Singapore-listed Midas Holdings, which raised HK$1.19 billion ($155 million) from a share sale in Hong Kong last week, has resumed its upward momentum ahead of its Hong Kong listing today, suggesting investors are confident that China’s rapidly expanding infrastructure build-out will benefit the Chinese railway product supplier.
Midas manufactures aluminium alloy extrusion products which are primarily used for high-speed trains and metro-train car bodies. Last year it had a 66% domestic market share within this industry.
Midas's share price has gained 7.3% since its Hong Kong offering price was fixed at HK$5.43 last Tuesday (September 28). The final price is equal to about S$0.93 per share and represents a 7% discount to the company’s closing price on the Singapore Exchange (SGX) on September 27. The stock closed at S$1.03 yesterday.
The rally in the Singapore-listed shares gives some relief to bankers involved in the deal who had strived to keep existing investors in Midas interested in the company, and at the same time, attract as many new investors as possible into the Hong Kong deal by offering some upside in the pricing of the new shares.
This can be a tricky task and many Singapore-listed companies that plan a Hong Kong share sale will first de-list their shares from Singapore prompted by fears that a secondary listing may dilute the price and investor appetite for their existing shares.
It has worked well for Midas so far as the stock soared in Singapore following the company's announcement of a Hong Kong share sale. Having traded at an average price of S$0.93 in the three months before the roadshow, the stock jumped 15% to S$1.07 on September 21 – the day the bookbuilding started. The share price fell 10% during the one-week bookbuilding, but has regained most of those losses after the Hong Kong offering price was fixed.
Midas estimated the net proceeds from the Hong Kong share sale at HK$1.12 billion. It sold 18.57% of its enlarged share capital, or 220 million new shares, of which 90% were earmarked for institutions and 10% for Hong Kong retail investors. The deal came with a 15% greenshoe option which, if fully exercised, could allow the company to raise up to $178 million.

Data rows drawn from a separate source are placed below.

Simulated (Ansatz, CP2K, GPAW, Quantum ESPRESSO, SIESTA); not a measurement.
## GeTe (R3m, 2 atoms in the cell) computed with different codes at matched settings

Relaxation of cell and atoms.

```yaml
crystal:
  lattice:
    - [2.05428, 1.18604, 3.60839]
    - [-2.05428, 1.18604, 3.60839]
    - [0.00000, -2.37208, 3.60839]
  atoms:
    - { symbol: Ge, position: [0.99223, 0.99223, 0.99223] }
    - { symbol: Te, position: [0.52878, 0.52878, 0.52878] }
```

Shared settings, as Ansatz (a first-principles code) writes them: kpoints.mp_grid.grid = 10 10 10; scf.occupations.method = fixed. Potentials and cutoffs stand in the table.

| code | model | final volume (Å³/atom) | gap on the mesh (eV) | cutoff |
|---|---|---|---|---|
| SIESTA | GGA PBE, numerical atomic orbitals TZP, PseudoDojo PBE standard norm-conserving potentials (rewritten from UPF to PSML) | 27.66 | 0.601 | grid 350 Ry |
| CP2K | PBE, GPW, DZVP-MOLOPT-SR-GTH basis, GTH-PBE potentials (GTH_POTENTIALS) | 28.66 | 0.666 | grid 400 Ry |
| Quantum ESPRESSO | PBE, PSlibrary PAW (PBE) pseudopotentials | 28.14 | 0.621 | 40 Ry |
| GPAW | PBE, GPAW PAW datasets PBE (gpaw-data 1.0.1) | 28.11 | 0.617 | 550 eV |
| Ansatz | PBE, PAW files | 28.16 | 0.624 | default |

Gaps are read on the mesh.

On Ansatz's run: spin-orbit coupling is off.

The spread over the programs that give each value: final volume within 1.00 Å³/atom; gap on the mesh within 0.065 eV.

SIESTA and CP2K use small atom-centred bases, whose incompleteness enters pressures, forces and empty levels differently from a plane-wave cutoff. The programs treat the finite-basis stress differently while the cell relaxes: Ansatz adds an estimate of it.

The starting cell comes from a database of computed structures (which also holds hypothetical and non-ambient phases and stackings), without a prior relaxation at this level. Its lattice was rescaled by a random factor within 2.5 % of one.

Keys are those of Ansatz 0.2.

Retail investors applied for 4.1 times the 22 million shares available to them, the company said in a statement to the SGX yesterday.
The institutional tranche was multiple-times covered, with most demand coming from Asia, supported by a couple of sizable orders from the US and one from Europe. The buyers included existing shareholders who participated to prevent their holdings from being diluted, and the demand was split equally between existing and new investors, a source said. About 50% to 60% of the demand came from long-only funds, 25% from hedge funds, the remainder from private banking groups and other investment firms, the source said.
Based on projected earnings for 2011, Midas's final price translated into a price-to-earnings (P/E) ratio of 15.6 times. Hong Kong-listed China Railway Construction Corp is currently trading at 14 times 2011 earnings.
Investors are interested in the stock because Midas provides an opportunity to directly invest in China's railway industry. Not that many stocks have the exposure to that industry, which is set to benefit from the growing demand for metro and high-speed trains, the source said.
China’s ministry of railway plans to invest Rmb2 trillion ($300 billion) from 2011 to 2015 to expand its railway system with an emphasis on the development of metro and high-speed rail lines. The country also plans to build 40,000 kilometres of new railway tracks between 2008 and 2020.
The Hong Kong share sale and listing is arranged by CCB International, Credit Suisse, and J.P. Morgan.